Whitmarsh: FOTA in teams' hands
Team principals must decide for themselves if the Formula One Teams' Association (FOTA) has a future, reckons its chairman Martin Whitmarsh, amid questions about its long-term viability


On the back of tensions about the implementation of the Resource Restriction Agreement (RRA), Ferrari team principal Stefano Domenicali warned on Sunday that FOTA could collapse if problems are not resolved at a meeting scheduled to take place at the Abu Dhabi Grand Prix.
With Red Bull Racing team principal Christian Horner also warning that FOTA is at a crossroads, the get together at the penultimate race of the season appears to be now key to the organisation going forward.
But Whitmarsh, who has been chairman of FOTA for the past two years, says he is not worried of its collapsing due to the RRA controversy.
"No I am not," he said, when asked by AUTOSPORT if he was concerned about FOTA's future. "I think FOTA is an association that has private meetings and I don't think I have often, I hope never, spoken about what goes on in the meetings. That would be the wrong thing to do.
"We are not a PR machine, we are there to make some progress. FOTA should be very proud of what has been achieved so far. It can only achieve what its membership wants it to achieve and I think we have still got work to do to play a strong and contributing part to this sport, but we will see going forward what we do."

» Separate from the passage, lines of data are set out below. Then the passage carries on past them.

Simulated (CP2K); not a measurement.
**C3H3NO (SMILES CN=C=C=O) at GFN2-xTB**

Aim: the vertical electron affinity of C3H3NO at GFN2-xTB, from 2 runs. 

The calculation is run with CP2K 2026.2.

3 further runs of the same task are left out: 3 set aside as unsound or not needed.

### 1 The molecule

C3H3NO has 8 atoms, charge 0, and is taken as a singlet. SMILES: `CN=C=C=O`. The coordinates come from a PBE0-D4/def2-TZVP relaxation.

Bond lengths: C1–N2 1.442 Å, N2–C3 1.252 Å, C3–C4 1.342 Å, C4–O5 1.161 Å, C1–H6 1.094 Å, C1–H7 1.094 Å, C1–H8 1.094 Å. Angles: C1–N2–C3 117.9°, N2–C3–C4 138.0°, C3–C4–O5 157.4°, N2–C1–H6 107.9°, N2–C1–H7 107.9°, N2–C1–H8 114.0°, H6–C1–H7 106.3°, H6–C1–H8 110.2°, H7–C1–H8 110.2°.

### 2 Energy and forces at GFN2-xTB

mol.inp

When asked about the stance of Horner, who also said recently in an interview that he does not spend much time thinking about FOTA, Whitmarsh said: "He probably doesn't. I don't think any of us want to spend too much time, I think we all want to go racing.
"We have a business to run and I think we have a range of vulnerable teams. Historically the winning teams and the big teams haven't cared two jots about the small teams.
"This is McLaren's 700th grand prix, and 107 grand prix teams have failed since we have been in motor racing. One of the reasons why I subscribe a little bit of time to FOTA is that we have an obligation to try and minimise [this situation] - we cannot afford to spit teams out at the rate we have over the past few years, or over the history of the sport.
"We have an obligation to try and make those teams survive. There are teams here that would openly concede that they would not be here without FOTA. That in itself is a positive, regardless of anything else we want to claim or point to."
He added: "It has never achieved as much as I would have liked, just as my car is never as quick as I would like it to be, and just as I am never as rich as I would want to be, but that is life. But I am proud of what it has achieved. And we can do more if all the teams want to and want to cooperate.
"We are an association that generally required unanimity to go forward on lots of these strategic issues and we are a sport full of egos, personalities, competitiveness and paranoia, but so far what has been achieved is fantastic.
"We have genuinely bought costs down for the big teams, we have arrested a number of things - things like DRS came out of FOTA, and things like Fans' Forums, but you can never do enough. F1 doesn't do enough for the fans, it doesn't do enough to promote itself, but FOTA has contributed.
"There are people around who don't want FOTA to be here I am sure, and ultimately the people that count are the teams. So if the teams reach a decision that, for the time being, we don't need it, then great. We will go and do something different."